Learn green construction . . . or just take a vacation, at Rancho Bosque Encantado
The 9-acre Rancho Bosque Encantado (enchanted forest ranch) is bordered by the botanical forest park to the south, and across the canyon from the Baja Montecito residential community to the east. RBE is owned by Mark Lurie, the founder of Baja Ecovillage.
From the start, Mark planned RBE for two purposes: to serve as a learning center where folks could get hands-on training in sustainable design and construction, and as a place where guests could stay in green cottages and campsites while attending a workshop or just visiting the area. These things are still in the works. Meanwhile, you can check out the ranch’s completed and in-progress cottages, campsites, and other projects below. For training in sustainable construction, Mark has started to produce online how-to videos, available on the Baja Ecovillage YouTube channel.
Current Structures
The Dome
The ranch’s first structure, the Dome encloses 380 square feet of living space in three intersecting shapes — two domes and one vault. Some of the sections are built entirely of reinforced local stone, but most of the structure is made with SuperAdobe — long sandbags filled with adobe (clay, sand, and water), stacked and reinforced with coils for barbed wire between each course. The interior and exterior surfaces were then plastered.
The Dome has a living room with a stone fireplace and high ceiling invaded by the formed branches of concrete tree sculpture outside the house. It’s equipped with a kitchen, a bathroom, and an ocean-view bedroom with an elevated sleeping loft.
Stonetree Cottage
Stonetree Cottage is next door to the Dome, and encloses 650 square feet. Its 15-inch thick, steel-reinforced double-layer stone walls support a steel-reinforced, hand-troweled concrete roof that was formed over a temporary plywood ceiling. The cottage’s oval-ish central chamber features a raised sleeping alcove with a skylight overhead and an ocean view through the bay window across the room. A split-level half-oval containing the small kitchen and big bathroom is nestled against the western portion of the central chamber.

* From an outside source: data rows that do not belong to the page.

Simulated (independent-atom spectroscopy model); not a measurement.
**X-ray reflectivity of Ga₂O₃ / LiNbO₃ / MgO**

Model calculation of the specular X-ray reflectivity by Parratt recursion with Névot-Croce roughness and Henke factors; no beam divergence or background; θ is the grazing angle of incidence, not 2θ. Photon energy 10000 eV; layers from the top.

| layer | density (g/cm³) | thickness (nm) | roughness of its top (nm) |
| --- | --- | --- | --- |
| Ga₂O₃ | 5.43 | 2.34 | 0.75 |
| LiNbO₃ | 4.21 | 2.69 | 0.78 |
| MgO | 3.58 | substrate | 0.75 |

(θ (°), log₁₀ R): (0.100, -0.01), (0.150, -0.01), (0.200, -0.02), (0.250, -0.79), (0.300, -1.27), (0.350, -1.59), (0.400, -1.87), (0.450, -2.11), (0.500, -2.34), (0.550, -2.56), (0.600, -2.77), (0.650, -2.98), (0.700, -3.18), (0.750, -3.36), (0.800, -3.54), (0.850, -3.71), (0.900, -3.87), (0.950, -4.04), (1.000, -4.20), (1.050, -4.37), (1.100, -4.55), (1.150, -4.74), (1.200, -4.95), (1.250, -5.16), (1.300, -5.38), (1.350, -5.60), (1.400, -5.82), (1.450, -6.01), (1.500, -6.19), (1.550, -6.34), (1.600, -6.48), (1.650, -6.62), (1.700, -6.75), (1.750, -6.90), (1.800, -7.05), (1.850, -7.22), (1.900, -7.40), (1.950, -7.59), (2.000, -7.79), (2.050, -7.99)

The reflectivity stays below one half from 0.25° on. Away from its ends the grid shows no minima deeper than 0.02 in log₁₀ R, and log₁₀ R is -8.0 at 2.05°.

The cottage’s handcrafted wood front door with leaded glass sidelights was recycled from a remodeled house. A large concrete-formed tree grows out of the roof to drape its broad, recycled-glass-mosaic branches and leaves over the cottage entrance. The roof occasionally also features the ranch’s friendly dogs, who hop up the natural rock outcropping next to the cottage to use its roof for sunbathing … or moonbathing.
Mom’s Cottage
This is the most conventionally constructed dwelling on the ranch. Its 420 square feet are enclosed by 2-foot-high stem walls built from local stone. The wood-framed walls atop the stone are 6 feet high, made from reclaimed lumber and covered with shiplap cedar siding milled from reclaimed fence pickets. The first two wall sections were framed and sided in San Diego, and then strapped to the roof of an SUV and (barely) sweet-talked across the border. Till we arrange a more certain import method, additional wall sections will be built onsite. The roof design is still under discussion.
The cottage has solar electrical, and is plumbed to capture gray water for irrigation. You’ll be able to see the ocean from anywhere in the cottage except the stone shower-tub sunken in the floor of the bathroom.
Solar Shed
This 80 sf structure is framed with locally purchased recycled and scrap lumber, most of it cut to length with a handsaw because the portable generator gave out that day. The south-facing 2:12-pitch shed roof holds 84 sf of photovoltaic panels, feeding eleven 12-volt batteries via a charge controller. An inverter converts the stored energy to 120v AC for powering lights and small appliances in Dome House, Stonetree Cottage, and Mom’s Cottage, which are connected to the system via 6-gauge wire running through buried conduit. (All electrical service at Baja Ecovillage must be underground.)
Future Ranch Projects
Repurposed Structures
Unlike most of the ranch’s structures, which are built to purpose onsite, its repurposed structures served some other purpose before being converted to homes. The transformation of the first such structure — a motorhome — is underway: The RV arrived at the ranch under its own power, but its wheels are now made of local stone, suggesting that it’s found its final parking spot on a small homesite near the ranch’s entrance.
Resting approximately 460 feet above the estuary’s high tide mark, Boat House won’t be going anywhere either. This old 24-foot fishing boat will be transformed into a tiny home. Resting near it is a large steel tank that’s to be converted to a Yellow Submarine living space.
Native Shelters
Mark has long been fascinated with the ways native cultures created livable shelters from local materials and minimal tools — and in how these primitive designs can be adapted to fit a modern lifestyle. His ranch plan includes a small village of yurts and other old-but-new native shelters suitable for workshop attendees and getaway guests.
Campground
The campground area overlooks a canyon at the western edge of the ranch, and will provide every campsite with ocean and coastal views. The plan calls for several tent sites and 10 to 12 rustic sites for vehicles. The area has been graded. The next phase: restrooms, which includes laying the water supply line and the gray and black water systems, and building the restroom structure itself. After that, we’ll prepare the campsites, add the landscaping, and build a covered picnic area near the tent sites.